Nicholas Carr's Rough Type blog jokes about Microsoft's container data centers being a trailer park.  But, he appends his blog later quoting the searchdatacenter interview with Mike Manos and Christian Belady.

UPDATE: There's more on the data center philosophy of the 'Soft Boys in this interview with Manos and one of his colleagues. On the attraction of containers: "One of the things we like about them is we can take a bunch of servers and look at the output of that box and look at the power it draws. At the end of the day, we can determine, 'What is the IT productivity of that unit? How many search queries were executed per box? How many emails sent or stored?' You can get into some really interesting metrics. A lot of people say you can't look at the productivity of a data center, but if you compartmentalize it - not as small as the server level, but at some chunk in between - you can measure productivity."
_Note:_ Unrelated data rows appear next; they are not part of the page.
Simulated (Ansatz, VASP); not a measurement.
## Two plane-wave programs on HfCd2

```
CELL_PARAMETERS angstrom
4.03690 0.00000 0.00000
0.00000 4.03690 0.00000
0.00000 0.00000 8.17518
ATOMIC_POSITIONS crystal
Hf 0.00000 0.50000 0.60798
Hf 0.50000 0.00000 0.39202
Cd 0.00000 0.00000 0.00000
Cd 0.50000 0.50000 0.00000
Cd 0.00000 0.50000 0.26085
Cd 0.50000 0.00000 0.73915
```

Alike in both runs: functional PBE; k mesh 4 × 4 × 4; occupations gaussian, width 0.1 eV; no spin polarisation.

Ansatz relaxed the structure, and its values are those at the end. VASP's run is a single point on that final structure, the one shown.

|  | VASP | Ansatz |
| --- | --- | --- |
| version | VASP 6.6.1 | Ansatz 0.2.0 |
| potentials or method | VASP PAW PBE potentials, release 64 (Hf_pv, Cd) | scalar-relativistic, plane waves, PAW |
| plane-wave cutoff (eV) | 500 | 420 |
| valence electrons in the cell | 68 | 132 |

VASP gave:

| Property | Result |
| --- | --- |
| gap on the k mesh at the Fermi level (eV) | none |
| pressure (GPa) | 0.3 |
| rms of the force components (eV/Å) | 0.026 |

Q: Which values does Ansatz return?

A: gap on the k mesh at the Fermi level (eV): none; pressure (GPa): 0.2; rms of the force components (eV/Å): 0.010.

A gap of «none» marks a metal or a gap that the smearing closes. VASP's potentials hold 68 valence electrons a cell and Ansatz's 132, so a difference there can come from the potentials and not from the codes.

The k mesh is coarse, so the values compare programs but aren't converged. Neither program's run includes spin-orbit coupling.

This is one advantage Microsoft will gain from going down the path of containers in that it will be easy for them to use the containers as a unit of measure for PUE and compute capability metrics. As they update the hardware in a container, they will be able to make comparisons between versions. They will now have 220 possible mini data centers (containers) to experiment on what are the right combinations - storage, memory, processors (AMD/intel), SSD, network configurations, power systems, etc. This is going to let them experiment and have a standard unit of comparison.  This is innovative.